General10.10.2011

Opinion Piece: Quality Management – Age of Multimedia drives need for reinvention

By Paul Fick, Divisional Managing Director of Jasco Enterprise Communication

Today’s reality is that customers no longer think, behave or interact with brands and companies the way they did in the past. The new reality is that social media and social interaction platforms can no longer be dismissed.

They are literally impacting business, exposing vulnerabilities and forcing organisations to act to address underlying issues.

If keeping your customers happy and loyal, and growing your customer base is your key driver, reinventing your Quality Management (QA) and Quality Assurance (QA) strategies can’t wait. Today, products, services, pricing and even customer feedback can be compared over the Internet at the click of a button. For more and more businesses the contact centre is quite literally their front door and the agent that picks up the call is the voice of the company and the yardstick against which the company will be measured; therefore, monitoring and managing the quality of service delivered by contact centre agents is vital. But QM is already 30 years old and with the Age of Multimedia upon us it’s probably high time for a serious QM make-over.

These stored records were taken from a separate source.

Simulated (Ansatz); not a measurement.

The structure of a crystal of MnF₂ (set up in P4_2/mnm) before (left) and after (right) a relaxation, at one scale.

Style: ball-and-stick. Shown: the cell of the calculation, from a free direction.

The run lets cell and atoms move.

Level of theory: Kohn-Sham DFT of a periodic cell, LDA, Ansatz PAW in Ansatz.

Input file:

The current shortfalls of QM include the fact that recordings are simply too one-dimensional and are being used for evaluation in one area  – the crucial information contained in those calls is not being leveraged to drive decision-making on products and services, marketing promotions, internal processes or even, in some instances, agent training and development.  In short, supervisors conducting QM are typically focussed on agents’

performance only, they are not using QM as a tool or methodology to improve and change their business at large.  The reinvention that is necessary for Quality Management and Assurance programmes is a ‘retooling’ to monitor different metrics – for exponentially greater benefit.

It’s no longer worthwhile for the organisation to just monitor agent performance and development.  The organisation (and this usually means the

supervisor) needs to monitor organisational performance against strategic initiatives on an enterprise-wide basis.  These strategic initiatives may include root-cause analysis to get to the bottom of problems, process improvements, branding through service, service-to-sales initiatives, overall behavioural trends and more. Lines must be opened to senior executives on an ongoing basis and this crucial information must be utilised to drive strategic business decisions and implementation.

In the Age of Converging Multimedia, the contact centre must play a more strategic role, focussing less on addressing one-off customer issues and more on understanding customers and what triggers some of  the underlying root causes that prompt the customer interactions to begin with. The aim of these reinvented centres is to help reduce operating costs, as well as enhance service and foster long-term customer relationships by building on data and information gathered.

To do this, QM systems will increasingly be reinvented as end-to-end solutions that reliably capture, store and retrieve customer interactions across multiple channels (e.g., telephone, voice over IP, email and the Web) and sites. The assessment of these interactions will be done against indicators that track the performance of agents and the contact centre, but more importantly will be used to track trends, gauge and facilitate exploration of the relationship among various technology metrics (such as ACD statistics and adherence data), and identify areas of opportunity or improvement.